Liz Cotrupi, director of the Office of Family Life and Ecclesial Movements, which sponsored the event, said it was in honor of the 50th anniversary of "Humanae Vitae."

The Office previously held an event focusing on the sexual revolution and the MeToo movement in the fall.

"We thought this would be a good sort of follow-up to that," Cotrupi said.

Cotrupi's daughter, Lizzie Cotrupi Pfunder, provided music, leading the attendees in worship songs before the speaking program began.

The first speaker was Stephanie Calis, a natural family planning instructor and author of "Invited: The Ultimate Catholic Wedding Planner." She is the co-founder and editor-in-chief of Spoken Bride, an online ministry for Catholic brides and newlyweds.

She explained that John Paul II coined the phrase "feminine genius" in his "Letter to Women," in which he wrote about the dignity and vocation of women. She said she was also drawn to his book "Love and Responsibility," which he wrote when he was a cardinal.

"I had never heard before that love could have any opposite besides hatred, and from this book I heard for the first time the idea that another opposite could be utility, using another person for your own self-serving ends," Calis said.

Calis said that for a long time she thought that to be feminine she had to be passive. She said she overanalyzed the complementarity of her relationships. She eventually overcame the limitations of her thinking by looking to the Virgin Mary. As she grew in Marian devotion through participation in the Militia Immaculata, her understanding of femininity changed. She was drawn to the mystery of the Visitation and the words of Mary's Magnificat.

"It wasn't until I started learning more about the life of Our Lady that I felt kind of released from that and saw what feminine strength can really be," Calis said.

Calis imparted three pieces of advice. One was to practice self-expression, thinking about appearance in a healthy way and keeping in mind that the body is an expression of the soul, as John Paul II taught in his Theology of the Body. Another was to build a culture of encounter, paying attention to people so they feel dignified and acknowledged, even during short interactions. The third was to not get caught up in stereotypes the way she had, because femininity does not mean one thing.

"Complementarity truly means bringing in the both of your strengths," Calis said.

The second speaker was Sue Ellen Browder, a former writer for Cosmopolitan magazine and author of "Subverted: How I Helped the Sexual Revolution Hijack the Women's Movement."

Drawing on a combination of personal experience and research, Browder talked at length about the history she outlined in her book. She said that when she began writing for Cosmopolitan in 1971, the feminist movement and the sexual revolution were two distinctly different things.

"John Paul II told us that, as Christians, we shouldn't totally reject feminism and we shouldn't totally accept it, but we should create a new feminism," Browder said.

Browder said the sexual revolution was largely built on propaganda, which she defined as "not complete lies, but half-truth, selected truth, and truth out of context."

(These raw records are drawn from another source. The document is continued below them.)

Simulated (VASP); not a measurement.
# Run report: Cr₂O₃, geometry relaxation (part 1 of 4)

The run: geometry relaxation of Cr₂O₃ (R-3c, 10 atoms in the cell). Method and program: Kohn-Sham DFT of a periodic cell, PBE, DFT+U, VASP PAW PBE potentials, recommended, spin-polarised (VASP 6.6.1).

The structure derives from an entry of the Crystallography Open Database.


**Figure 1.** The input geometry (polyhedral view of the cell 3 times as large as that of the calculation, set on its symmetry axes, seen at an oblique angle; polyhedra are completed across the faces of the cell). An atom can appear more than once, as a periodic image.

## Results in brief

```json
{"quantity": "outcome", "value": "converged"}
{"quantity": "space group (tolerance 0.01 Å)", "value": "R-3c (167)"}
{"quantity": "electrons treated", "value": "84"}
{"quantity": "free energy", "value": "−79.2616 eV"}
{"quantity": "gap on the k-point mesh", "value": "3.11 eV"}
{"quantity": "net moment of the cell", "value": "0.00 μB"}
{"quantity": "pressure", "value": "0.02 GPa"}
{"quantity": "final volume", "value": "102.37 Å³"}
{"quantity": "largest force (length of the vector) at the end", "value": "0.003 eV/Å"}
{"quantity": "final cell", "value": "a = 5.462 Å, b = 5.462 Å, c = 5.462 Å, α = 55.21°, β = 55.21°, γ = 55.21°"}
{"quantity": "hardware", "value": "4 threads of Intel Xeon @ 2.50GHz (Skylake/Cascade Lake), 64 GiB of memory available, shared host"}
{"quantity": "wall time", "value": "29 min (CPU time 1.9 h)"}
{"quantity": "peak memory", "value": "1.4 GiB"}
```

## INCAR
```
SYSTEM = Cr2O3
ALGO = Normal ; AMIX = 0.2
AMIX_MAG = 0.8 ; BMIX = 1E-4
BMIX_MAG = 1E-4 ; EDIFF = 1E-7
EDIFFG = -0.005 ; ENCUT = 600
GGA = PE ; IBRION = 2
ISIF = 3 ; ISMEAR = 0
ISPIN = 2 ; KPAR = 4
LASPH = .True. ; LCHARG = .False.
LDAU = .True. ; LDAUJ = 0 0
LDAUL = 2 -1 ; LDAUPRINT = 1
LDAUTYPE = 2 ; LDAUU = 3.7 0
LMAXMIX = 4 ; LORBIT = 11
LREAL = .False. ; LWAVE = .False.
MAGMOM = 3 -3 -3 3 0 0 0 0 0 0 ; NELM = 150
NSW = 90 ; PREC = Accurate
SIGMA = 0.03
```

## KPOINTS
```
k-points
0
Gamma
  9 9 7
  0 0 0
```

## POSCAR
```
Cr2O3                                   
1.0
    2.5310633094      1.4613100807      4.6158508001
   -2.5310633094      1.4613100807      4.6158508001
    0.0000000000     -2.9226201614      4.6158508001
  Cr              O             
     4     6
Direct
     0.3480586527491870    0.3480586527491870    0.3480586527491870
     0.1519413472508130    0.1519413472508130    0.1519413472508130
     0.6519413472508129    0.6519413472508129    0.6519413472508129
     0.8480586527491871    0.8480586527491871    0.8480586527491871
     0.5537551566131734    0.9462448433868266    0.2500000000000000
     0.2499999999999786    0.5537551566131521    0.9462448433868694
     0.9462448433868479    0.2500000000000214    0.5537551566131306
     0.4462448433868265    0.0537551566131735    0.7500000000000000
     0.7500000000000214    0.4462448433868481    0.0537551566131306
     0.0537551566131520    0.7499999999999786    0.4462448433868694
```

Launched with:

She said that Helen Gurley Brown, the editor-in-chief of Cosmopolitan, taught that hard work and sex separated from love, marriage, and children would set women free. Browder said that most of the stories Cosmopolitan published reflecting this belief were fictitious.

Browder said that even as she promoted the "Cosmo girl" lifestyle, she felt it was not for her. She was happily married and had two children.

"Intuitively, I knew, without articulating it, that a woman is strongest, happiest, and most empowered when she's not left alone and isolated, but when she is interconnected in a strong bond of love with others," Browder said.

She described how Lawrence Lader, a co-founder of NARAL, changed the way Americans thought about abortion. Lader wrote the book "Abortion," which Browder called "a masterpiece of propaganda" and credited it with deceiving two key figures, feminist leader Betty Friedan and Supreme Court Justice Harry Blackmun.

Friedan, who believed feminism ought to include women who choose to become mothers, helped to get abortion in the National Organization for Women's political bill of rights on Nov. 18, 1967. Browder pointed to this event as a turning point, when feminism became intertwined with the sexual revolution.

Blackmun's law clerk, George Frampton Jr., introduced him to Lader's book during the process of writing the opinions for "Roe v. Wade" and "Doe v. Bolton." Blackmun cited Lader's book many times throughout the opinion.

"When he used this book as the very foundation for the history of abortion in 'Roe v. Wade,' he became as a blind man following a blind guide. Lader set himself up as an authority on centuries of abortion legal history, and on two millennia of Catholic teachings about abortion, and Blackmun and his clerk fell for the ruse," Browder said.

She said that pro-life, pro-family feminists "have to reclaim our true history and tell our story, which has long been suppressed and forgotten."

She urged attendees to fast, to pray, and to remember that the sexual revolution and feminism are "two radically separate movements."

"You in the pro-life movement have been faithful for 50 years. And there's no doubt in my mind that if you keep praying and doing what you're doing, you will win this war," Browder said in closing.

After the speaking program, Liz Cotrupi addressed the attendees. She said this topic was particularly relevant now in Massachusetts because the ROE Act is in committee. If passed, the ROE Act would significantly deregulate abortion in Massachusetts.

"One of the reasons why we do something like this is to try to bring an awareness and to say, 'We have been fooled, but fooled no longer,'" Cotrupi said.